When climate scientists look at Antarctica, they see a ticking time bomb. If the ice sheet melts, it will raise sea levels by tens of feet, flooding coastal cities around the globe. The southern continent is relatively stable, but rising temperatures are melting the island from the inside out. Two new studies published in the journal Nature catalogue the melting and explain what it could mean for sea-level rise.
Researchers examined decades of photos from satellites and military aircraft documenting hundreds of meltwater channels around the perimeter of the continent. They traced some streams deep into Antarctica’s frozen interior and discovered ponds of meltwater more than 4,000 feet above sea level, where no one expected to find liquid H2O.
In some places, the terrain had contributed to the melting. Blue ice and dark mountains absorb more sunlight than the white snow. These features gathered the extra heat needed to thaw Antarctic. Meltwater channels tend to grow in warmer months and refreeze in the winter. But scientists worry that rising temperatures spur continual melting, accelerating sea-level rise.

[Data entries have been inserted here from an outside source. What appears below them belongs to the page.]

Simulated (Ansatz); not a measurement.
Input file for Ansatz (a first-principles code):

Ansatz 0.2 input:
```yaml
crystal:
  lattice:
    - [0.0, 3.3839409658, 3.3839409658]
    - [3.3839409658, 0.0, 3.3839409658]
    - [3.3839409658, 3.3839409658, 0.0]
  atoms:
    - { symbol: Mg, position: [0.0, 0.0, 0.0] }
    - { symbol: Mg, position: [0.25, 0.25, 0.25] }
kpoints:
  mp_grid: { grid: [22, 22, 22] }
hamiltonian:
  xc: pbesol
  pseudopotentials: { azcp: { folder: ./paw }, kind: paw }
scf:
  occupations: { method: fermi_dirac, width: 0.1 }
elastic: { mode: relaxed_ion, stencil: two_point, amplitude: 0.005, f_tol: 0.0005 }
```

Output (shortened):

Ice shelves along the edge of the continent holding back massive, terrestrial glaciers ae breaking up, allowing glaciers to slip into the ocean. Meltwater may, in some instances, lubricate the underside of the glacier, hastening its passage. Meltwater can also burrow into the ice shelf, cleaving apart large chunks of ice, what's currently happening to the Larsen C Ice Shelf, which is expected to break off the continent soon.